There is a forthcoming conference on Land Dialogues at the Charles Sturt University in Wagga Wagga, NSW, Australia. It is an interdisciplinary approach to place/space and human/non-human convergence discourses. The conference blurb says that this involves the following themes:
(1) Analysis or application of existing or emergent dialogues with land in indigenous, pre-colonial, post-colonial and anti-colonial contexts.(2) Explorations of the limits (or perceived limits) of sustainment principles, sustainabilities, ecologies and agriculture.(3) New/Old Frontiers, Land and the Digital and explorations of, or reflections on potentials for new topographies including data visualisations in relationship to land. (4) Experimental or experiential works or non-standard items including exhibition or performance towards dialogue with land.

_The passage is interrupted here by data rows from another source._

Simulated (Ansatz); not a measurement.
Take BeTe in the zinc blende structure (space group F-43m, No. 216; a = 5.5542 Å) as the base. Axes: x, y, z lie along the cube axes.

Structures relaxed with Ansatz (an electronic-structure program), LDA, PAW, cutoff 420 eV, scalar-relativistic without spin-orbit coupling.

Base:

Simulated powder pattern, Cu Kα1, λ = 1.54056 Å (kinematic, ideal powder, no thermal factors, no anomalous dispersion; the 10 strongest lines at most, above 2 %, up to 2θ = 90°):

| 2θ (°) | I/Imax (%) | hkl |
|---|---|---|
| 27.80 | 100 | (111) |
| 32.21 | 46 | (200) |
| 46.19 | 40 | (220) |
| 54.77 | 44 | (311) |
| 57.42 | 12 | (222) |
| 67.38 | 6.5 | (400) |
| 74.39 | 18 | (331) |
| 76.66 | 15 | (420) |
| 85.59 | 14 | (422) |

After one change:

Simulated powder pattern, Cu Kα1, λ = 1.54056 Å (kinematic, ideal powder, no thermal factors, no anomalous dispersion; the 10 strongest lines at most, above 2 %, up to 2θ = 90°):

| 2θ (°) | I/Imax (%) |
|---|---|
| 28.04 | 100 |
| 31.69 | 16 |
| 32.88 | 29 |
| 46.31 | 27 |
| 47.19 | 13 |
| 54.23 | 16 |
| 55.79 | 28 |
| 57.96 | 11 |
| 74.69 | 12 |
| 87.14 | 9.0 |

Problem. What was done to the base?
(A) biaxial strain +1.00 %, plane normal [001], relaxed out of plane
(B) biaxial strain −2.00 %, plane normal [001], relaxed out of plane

Theme (4) includes a photographic exhibition that is curated by
James Farley entitled
Land Dialogues – Contemporary Australian Photography (in Dialogues with Land). The Photographers involved include
Christine McFetridge, Kate Robertson, Renata Buziak, James Farely,
Chris Orchard,
Jacob Raupach, Felix Wilson, C
arolyn Young and Amy Findlay. However, it is unclear what kind of dialogue with the land these photographers are engaged in since there is no curatorial statement online apart from the general statement that photographers involved are exploring and reevaluating how the Australian community identifies, represents and values the spaces that we create and occupy. Surprisingly, there no abstracts of the conference papers online.
Currently we have a vacuum about the nature of dialogues with nature in contemporary photography within the gallery system that was once premised on the modernist divide of nature and culture as mutually exclusive. Nature was landscape rather than country, and nature existed in a repressed state in the galleries through the 1980s and early 1990s. So what kind of dialogues with nature are happening in the second decade of the 21st century, given that agricultural industrialisation, which was an early cornerstone of Australian modernity, has left us with parched catchment areas, salt encrusted soil and degraded rivers?
My own work in the Edgelands project —
here and
here —-can be considered to be a dialogue with the land as opposed to country. This image of the
Murrumbidgee River near Hay is an example:
Murrumbidgee River
The Murrumbidgee River runs through Wagga Wagga and it is the second largest source of water flows into the Murray-Darling system. The 1,600 km long river is ranked as one of the two least ecologically healthy of 23 tributary rivers in the Basin. Lake Burley Griffin, which is a part of the upper Murrumbidgee, is pretty much a fetid carp pond. By the mid 1970s, almost all of the water in the Murrumbidgee Irrigation Area had been allocated to irrigators, and today we are seeing an example of river system collapse with the signs of an ecological disaster are all too clear.
More generally, currently, 90 percent of the water consumed in the Murray-Darling Basin is used to irrigate agricultural lands, effectively diverting water into new networks, expanding the system of waterways from ephemeral creeks, to regulated channels next to irrigated fields. The history is one of the River Murray being overused and state and federal governments have failed to ensure the rivers resources have been used in a sustainable way.There is little in the way of caring for country here.
It is widely accepted that extensive land and water mismanagement including bad farming practices that has included widespread deforestation, and significant human manipulation of the rivers through the construction of dams and weirs, has resulted in the reversal of natural ow cycles and over allocation of water licences in the Basin.
river gum, Murrumbidgee River
Massive extractions of water from the Murray River for irrigation have degraded the ecological health of the river country whilst the rapid ecological decline of the rivers and waterways is leading to issues such as salinity, poor water quality, stressed forests, dried wetlands, threatened native species, feral animals and noxious weeds.
Despite the information provided by the CSIRO on the projected impacts of climate change on the Murray-Darling Basin and sustainability ethos of the
Murray-Darling Basin plan, state and federal governments continue to develop strategies that encourage the use of water resources by irrigated agriculture. This suggests that photography needs to develop a critical language if it is to engage in dialogues with, and about, the land.